Somehow, while reading his book, I was transported into a state of bliss. It was as if it were a direct channel to the Infinite Bliss of which the mystics throughout the ages have sought. It is one of four books that have had that effect on me, and all four focussed heavily on the subject of illusion, reality, and Oneness. The other three books were Meher Baba’s God Speaks, Bhau Kalchuri’s The Nothing and the Everything, and Christopher Ott’s recent offering, Essentials of a Spiritual Metaphysics. I was always struck by what Meher Baba said of Stay with God: “It is a perfect commentary on God Speaks.”

180px-ancient_one5These books are so powerful, that if I were to seclude myself away for a period of time and re-read these books consecutively, non-stop (except for sleeping and eating) that I would drop dead from the inner dormant forces released.

Anyway, back to my story. In the early 1980s, one Sunday I went to Westwood Village (the section of Los Angeles where UCLA is located) to see a movie. Not able to find any parking, I went to the small parking lot of the Avatar Meher Baba Center of Southern California, which was nearby on Santa Monica Blvd. I figured since the Center was closed, there was no harm in parking there for a few hours.

It turned out, however, that there was a meeting there that afternoon, a Board of Directors meeting. When the board members arrived, and seeing a car in the parking lot (obviously someone taking advantage of free parking), their first inclination was to have the car towed away. But then, a woman named Kathleen O’Quinn Havens, saw the book Stay with God on the front seat, and announced to the board members, “It must be Greg Butler’s car because Stay with God is on the front seat. She knew I loved this book so much, that later she bought me an autographed copy of it as a present. I’ll never forget that. And I’m also grateful to her that my car wasn’t towed that Sunday afternoon.

Fast forward a few years to when, due to my wife’s career at the University of Missouri, my family and I ended up living in Columbia, Missouri. I was sure that there was no one in this town who shared my passion for Meher Baba, but it turned out, I was wrong.

I received a call one night from Meher Baba’s nephew, Dara. He told me he was coming to Columbia. I asked him why. He said there was a close friend of the family living there named Janice Reiman. (Janice had helped take care of Meher Baba’s brother, Adi, at the end of his life. She now lives in India helping to take care of Bhau Kalchuri.)

I contacted Janice and we became friends, and we both got to spend time with Dara when he came to town.

But one day, Janice called me and asked if I would join her for a presentation on Meher Baba at the local Unitarian church. And when I agreed, she asked that I bring some of my books about Meher Baba, in case some people wanted to browse through them.

So of course, one of the books I brought was my autographed copy of Stay with God. And to my surprise, Janice brought the same book, along with several others.
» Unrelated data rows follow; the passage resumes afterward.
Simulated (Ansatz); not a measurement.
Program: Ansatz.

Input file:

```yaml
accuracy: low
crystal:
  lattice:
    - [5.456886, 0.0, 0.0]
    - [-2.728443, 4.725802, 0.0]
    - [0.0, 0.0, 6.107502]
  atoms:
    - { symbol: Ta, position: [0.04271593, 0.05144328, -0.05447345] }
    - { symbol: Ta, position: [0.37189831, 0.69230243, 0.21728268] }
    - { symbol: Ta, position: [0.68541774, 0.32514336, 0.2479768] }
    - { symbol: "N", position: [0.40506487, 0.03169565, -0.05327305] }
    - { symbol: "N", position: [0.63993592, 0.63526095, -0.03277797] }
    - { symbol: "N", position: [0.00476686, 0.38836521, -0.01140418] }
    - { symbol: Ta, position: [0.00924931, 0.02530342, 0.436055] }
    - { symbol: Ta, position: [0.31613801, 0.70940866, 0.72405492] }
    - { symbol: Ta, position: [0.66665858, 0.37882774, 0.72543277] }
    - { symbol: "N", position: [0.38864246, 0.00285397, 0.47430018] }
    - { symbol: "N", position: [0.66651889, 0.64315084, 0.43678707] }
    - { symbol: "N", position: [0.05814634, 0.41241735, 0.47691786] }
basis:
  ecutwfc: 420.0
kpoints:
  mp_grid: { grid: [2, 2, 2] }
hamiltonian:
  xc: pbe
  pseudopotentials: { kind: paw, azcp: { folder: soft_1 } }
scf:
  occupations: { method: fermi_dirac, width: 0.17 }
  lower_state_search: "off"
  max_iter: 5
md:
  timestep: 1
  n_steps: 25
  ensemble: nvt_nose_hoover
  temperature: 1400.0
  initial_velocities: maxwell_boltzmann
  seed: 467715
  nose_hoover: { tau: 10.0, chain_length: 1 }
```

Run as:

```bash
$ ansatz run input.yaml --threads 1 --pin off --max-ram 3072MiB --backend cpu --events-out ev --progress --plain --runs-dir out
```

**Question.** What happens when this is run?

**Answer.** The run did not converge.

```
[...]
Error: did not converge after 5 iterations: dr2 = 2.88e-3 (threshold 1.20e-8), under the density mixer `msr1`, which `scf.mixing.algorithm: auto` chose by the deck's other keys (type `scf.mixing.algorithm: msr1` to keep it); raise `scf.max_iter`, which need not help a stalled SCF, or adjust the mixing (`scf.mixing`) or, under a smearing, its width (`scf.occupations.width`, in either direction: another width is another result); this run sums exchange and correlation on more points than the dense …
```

When the event was over, I collected my books, and was walking through the parking lot, when it occurred to me to make sure I had the right copy of Stay with God. I surely didn’t want to lose my autographed copy.

So I opened the book to make sure I had the right copy. It was autographed all right. But not by Francis Brabazon. It was autographed by Meher Baba. So like an honest autograph collector, I had to go back to Janice and exchange her Meher Baba autographed copy for my Francis Brabazon autographed copy — a painful but correct thing to do.

But back to Francis and why this book was so important to me. He wrote, in less than four paragraphs, words that set the course of my life in motion, about the hesitancy in Man to surrender to the God-Man, of self’s hesitancy to surrender to Self:

We have become cowards making out we are heroes. We demand proof that first, Self is One, that our brother is our brother; second, that an individual man can be the conscious totality of that Self; and third, that he whom others declare to be Him, is Him.

The first two proofs may be obtained by (1) an honest intellectual inquiry — as stated in the Katha Upanishad, “Go back from effect to cause until you are compelled to believe;” (2) a thorough examination of suffering and its causes — as recommended by Gotama Buddha; (3) practising renunciation of oneself as one is — as required by Jesus; (4) living the attributes of real humanity (trying to become a real human being) as demonstrated by Mohammed. The third proof rests upon the evidence of His authority and His works — the authority of love and the works of love. This proof must be sought personally in His presence.

We are required, paraphrasing the opening lines of Sankaracharya’s Viveka Chudmani, “to surrender ourselves to this One who is the end of all knowledge and its questing, the goal of all love and its suffering — the only Self, the Bliss.” But He, although the only one with real authority, unlike the authoritarians, demands nothing of us; we are left free to make the demand of ourselves — we may remain surrendered to our own inadequacy and futile aggressiveness or we may surrender to our own realized Completeness and Unity as manifested in Him; we may retain our hardness of separate identification or willingly dissolve ourselves in our own Being of Love.

“The Ocean becomes drop. The drop-becoming-Ocean has to drown itself in itself to realize that it always was the Ocean.”

In hindsight, I realize that even though I don’t have the Meher Baba’s autographed copy of Stay with God, he gave me something much more valuable. He gave me his presence and a drop of His bliss, and the conviction that He is the Ancient One, the Avatar, God in human form. He is Infinite Love, and as the late singer-song writer Bob Brown used to sing to Him: “You are so close, you make my breath seem far.”